Student artwork featured at Paul Gregory’s

Hannah Francil stands in front of some of her artwork at Paul Gregory’s Bakery and Café.

Hannah Francis stands in front of some of her artwork at Paul Gregory’s Bakery and Café.

By TAYLOR HARTZ
STAFF WRITER

There is hardly a blank space on the walls of Paul Gregory’s Bakery and Café, and it’s by design. Owner Paula Pierson teamed up with the advanced placement art class at Southington High School, and she found a way to use available space to showcase young, local artists.

One wall of the café will be dedicated entirely to student art.

“It’s a great opportunity for students of the art program to contribute to the community by displaying their art work,” said SHS art teacher Thomas Horanzy.

Pierson said that when she was considering options for decorating, she saw a great opportunity to “show the Southington community what these students are capable of.”

The first featured student was Hannah Francis, a senior in Horanzy’s art seminar and advanced placement studio art courses.

After excelling in Horanzy’s advanced painting and advanced drawing courses, Francis is now working on a 12-piece concentration project focused on physical displays of mental illnesses.

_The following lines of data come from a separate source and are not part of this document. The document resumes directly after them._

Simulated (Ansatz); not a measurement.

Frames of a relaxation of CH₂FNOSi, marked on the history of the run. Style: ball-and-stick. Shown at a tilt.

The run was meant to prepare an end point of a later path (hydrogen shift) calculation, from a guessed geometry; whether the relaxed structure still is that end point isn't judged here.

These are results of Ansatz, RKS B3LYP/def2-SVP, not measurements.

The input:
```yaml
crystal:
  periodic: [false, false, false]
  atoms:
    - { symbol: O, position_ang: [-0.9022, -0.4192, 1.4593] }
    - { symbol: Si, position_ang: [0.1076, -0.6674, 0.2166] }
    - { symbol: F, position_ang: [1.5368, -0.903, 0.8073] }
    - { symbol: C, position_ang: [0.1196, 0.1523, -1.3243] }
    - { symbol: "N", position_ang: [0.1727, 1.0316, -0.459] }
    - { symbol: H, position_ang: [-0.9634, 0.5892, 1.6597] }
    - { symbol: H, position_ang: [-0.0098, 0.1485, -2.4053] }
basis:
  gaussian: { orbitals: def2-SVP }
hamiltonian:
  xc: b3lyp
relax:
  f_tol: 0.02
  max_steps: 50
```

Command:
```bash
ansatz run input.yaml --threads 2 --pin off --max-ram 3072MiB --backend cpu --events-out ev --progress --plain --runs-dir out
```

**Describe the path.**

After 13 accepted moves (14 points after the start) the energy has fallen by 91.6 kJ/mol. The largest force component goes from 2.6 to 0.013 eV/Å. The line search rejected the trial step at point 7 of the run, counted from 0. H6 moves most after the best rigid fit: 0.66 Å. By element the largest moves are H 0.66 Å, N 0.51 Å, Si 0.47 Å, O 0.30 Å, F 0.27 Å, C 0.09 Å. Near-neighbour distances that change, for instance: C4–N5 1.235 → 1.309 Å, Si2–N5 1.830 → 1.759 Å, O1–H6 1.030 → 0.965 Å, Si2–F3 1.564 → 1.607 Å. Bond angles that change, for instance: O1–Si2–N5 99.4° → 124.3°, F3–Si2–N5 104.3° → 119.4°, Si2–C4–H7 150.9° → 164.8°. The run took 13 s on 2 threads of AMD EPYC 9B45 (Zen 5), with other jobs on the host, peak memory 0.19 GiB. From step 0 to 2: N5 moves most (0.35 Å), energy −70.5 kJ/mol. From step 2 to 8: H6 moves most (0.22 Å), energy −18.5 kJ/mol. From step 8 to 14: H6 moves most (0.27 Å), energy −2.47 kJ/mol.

Several of her paintings and drawings have been hung at Paul Gregory’s, with one new opportunity separating the gallery from her high school art shows. At the café, her work is for sale.

Pierson said the Chamber of Commerce has helped facilitate the project, and the chamber has been instrumental in reaching out to teachers and businesses.

She chose to allow the pieces to be sold in the gallery to help students spark their careers. “This could lead to future job opportunities,” said Pierson. “This is our way to pay it forward.”

For Francis, it has already worked. State Rep. David Zoni commissioned a piece from the young artist shortly after her gallery was hung.

“It gives them a sense of the future,” said Pierson.

To further this goal, Pierson hosted a formal gallery opening for Francis and plans to do so for every upcoming artist.

The reception included community leaders, teachers, family, and friends, and required Francis to speak publicly about the work she had on display.

This individualized focus on their work and professionalism may be the students’ first chance to display their work as professional artists.

“I got the feel of what it was like to present my work,” said Francis, who said the opening was a new experience for feedback, criticism and discussing techniques.

Francis plans to attend University of Hartford to pursue an education and career in art and said the opportunity at Paul Gregory’s has taught her a great deal about pricing, gallery displays, and professional presentation.

Pierson plans to select a new student artist each month to fill the gallery.